Galaxy Digital and Sharplink are launching a $125 million fund to deploy capital into decentralized finance yield strategies, a move that pushes deeper into higher-risk onchain opportunities.
"This fund is the clearest expression of that conviction," Sharplink CEO Joseph Chalom said, highlighting the strategy to make the company's Ethereum treasury "maximally productive."
The Galaxy Sharplink Onchain Yield Fund, LP, will consist of a $100 million commitment from Sharplink's staked Ethereum treasury and $25 million from Galaxy. Galaxy will manage the fund, selecting protocols and managing risk for a strategy designed to capture returns that can exceed 10 percent annually, a significant step up from the roughly 2.5 percent to 3.5 percent currently earned from staking.
The partnership puts part of Sharplink’s 872,984 ETH treasury to work beyond passive staking, seeking to boost returns as its market value trades at a discount to its crypto holdings. The move comes just weeks after DeFi protocols like Kelp DAO and Drift suffered hacks totaling over $570 million in April, a backdrop that Chalom argues will raise security standards for institutional-grade participants.
The new fund represents a strategic evolution for Sharplink, the second-largest corporate holder of Ethereum with a treasury valued at $2.1 billion. The company's stock currently trades at an mNAV of 0.79, meaning its equity is valued at less than its digital asset reserves. By pursuing more active strategies like lending and liquidity provisioning, Sharplink aims to generate excess returns that accrue back to shareholders.
"We’ve been very vocal that our job as an Ethereum treasury company is to make our ether productive first and, over time, to maximize that productivity,” said Chalom, the former head of digital assets strategy at BlackRock.
The collaboration gives Sharplink access to Galaxy's institutional research and risk management framework. Galaxy has been actively deploying hundreds of millions of dollars in onchain strategies since 2020.
"Institutional capital is moving onchain, and the infrastructure to support it has matured to a point where allocators can access yield, liquidity, and risk management with the same rigor they expect in traditional markets,” said Mike Novogratz, Founder and CEO of Galaxy.
The move is not without risk. The DeFi sector was hit by a series of high-profile exploits in April. North Korean hackers were blamed for the theft of $285 million from Drift Protocol and a separate $292 million attack on Kelp DAO. Chalom, however, sees the recent turmoil as a catalyst for improving standards.

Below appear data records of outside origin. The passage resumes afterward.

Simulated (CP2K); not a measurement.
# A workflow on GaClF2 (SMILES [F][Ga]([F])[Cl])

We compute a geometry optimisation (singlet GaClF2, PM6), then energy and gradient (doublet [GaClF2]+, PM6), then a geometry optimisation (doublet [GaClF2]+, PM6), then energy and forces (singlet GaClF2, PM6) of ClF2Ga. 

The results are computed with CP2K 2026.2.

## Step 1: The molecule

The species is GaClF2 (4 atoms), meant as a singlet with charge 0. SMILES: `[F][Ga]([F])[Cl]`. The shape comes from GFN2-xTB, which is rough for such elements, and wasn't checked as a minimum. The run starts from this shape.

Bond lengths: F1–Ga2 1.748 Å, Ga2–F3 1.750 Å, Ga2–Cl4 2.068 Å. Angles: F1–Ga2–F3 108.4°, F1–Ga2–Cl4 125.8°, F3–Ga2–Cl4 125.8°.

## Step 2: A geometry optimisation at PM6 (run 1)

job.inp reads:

“Those in DeFi who take the time to put security first will be the survivors, and we’re going to support and invest in those protocols," Chalom said. "All those who don’t meet institutional standards will likely no longer be able to attract capital.”
Sharplink reported its first-quarter earnings on May 11, posting a net loss of $685.6 million, largely due to a $506.7 million unrealized loss on its crypto assets and a $191.7 million impairment charge under US GAAP accounting rules. The company noted these do not represent realized economic losses. Since launching its treasury strategy in June 2025, Sharplink has generated 18,800 ETH in staking rewards.
This article is for informational purposes only and does not constitute investment advice.